From Mr A. M. Hughes

Sir, - The Revd Teresa Boyland (Letters, 2 May) thinks that paying contributions into a pension scheme makes it funded. This is incorrect.

A funded scheme has a legally separate pot of invested money. A company pension scheme, for instance, normally has a trust fund legally separate from the company's assets to hold the investments of its pension fund. Pension payments are made out of the fund.

The idea is that by investing the contributions (from employer and employees), the fund's income will be enough to pay the pensions as they fall due. Every three years, an actuary reports on whether the assets of a scheme are enough to meet its present and future liabilities, and a company can then act on the report, by changing either contributions or accrual of future benefits.

An unfunded scheme has no pot of money behind it. The cost of pensions comes out of current contributions (whether from employer, employee, or taxpayers). They are pay-as-you-go pensions. Nearly all public-sector pension schemes are unfunded: police, fire-fighters, civil servants, health workers (local-government schemes are the main exception). The state pension is also unfunded: although National Insurance contributions are used for calculating entitlement, they come nowhere near to meeting the annual cost. An unfunded scheme makes no provision for future pension payments.

Professor Northcott was quite correct in his comments about the huge liabilities that are building up. Public-sector schemes have combined liabilities of £900 billion, the state pension £3800 billion (ONS figure). This is why the Government is desperate to modify public-sector schemes, to make them less expensive, and why there is concern about there being fewer working (taxpaying) people to support increasing numbers of pensioners in years to come. This is where some people see an intergenerational injustice.

3 Moody Road, Headington
Oxford OX3 0DH

From Mr Geoff Saltmarsh

Sir, - Professor Northcott's article had the hallmarks of a prophetic utterance: he clearly stated that this is what we are doing, and this will be the consequence. It gained the rare accolade of being an article that I cut out and kept for future use.

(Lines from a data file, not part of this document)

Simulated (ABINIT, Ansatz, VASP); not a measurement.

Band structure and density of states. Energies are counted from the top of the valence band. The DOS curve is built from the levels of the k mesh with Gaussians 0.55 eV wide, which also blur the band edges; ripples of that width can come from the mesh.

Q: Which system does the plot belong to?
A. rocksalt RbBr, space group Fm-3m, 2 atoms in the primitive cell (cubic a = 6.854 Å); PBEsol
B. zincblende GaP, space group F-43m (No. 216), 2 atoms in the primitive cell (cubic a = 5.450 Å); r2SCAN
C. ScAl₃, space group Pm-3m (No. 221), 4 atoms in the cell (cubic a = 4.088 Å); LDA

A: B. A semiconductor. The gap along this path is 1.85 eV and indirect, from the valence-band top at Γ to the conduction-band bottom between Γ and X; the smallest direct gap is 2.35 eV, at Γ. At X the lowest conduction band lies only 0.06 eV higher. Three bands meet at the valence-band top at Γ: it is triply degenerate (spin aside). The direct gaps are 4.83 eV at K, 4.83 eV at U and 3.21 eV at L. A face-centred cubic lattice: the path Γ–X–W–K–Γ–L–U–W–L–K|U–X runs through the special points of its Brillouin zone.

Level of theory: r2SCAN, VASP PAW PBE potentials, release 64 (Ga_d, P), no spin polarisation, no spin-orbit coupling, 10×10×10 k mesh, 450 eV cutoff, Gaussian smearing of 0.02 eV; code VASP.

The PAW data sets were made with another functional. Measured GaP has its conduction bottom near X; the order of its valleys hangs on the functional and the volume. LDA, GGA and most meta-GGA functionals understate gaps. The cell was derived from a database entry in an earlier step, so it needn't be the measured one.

Both the letters in the 2 May issue attempted to obscure his conclusions by making specious technical points. It is not necessary for me to know about double-entry bookkeeping for me to be quite clear that if a couple regularly fund their annual cruise by increasing their borrowing, then the inheritance that they will pass on to their children and grandchildren will be reduced by the amount of this debt. The same applies to national consumption.

Instead of such negative letters, we should have heard gratitude for his brave attempt to alert us to the situation, both financial and ecological, into which we appear to be sleepwalking.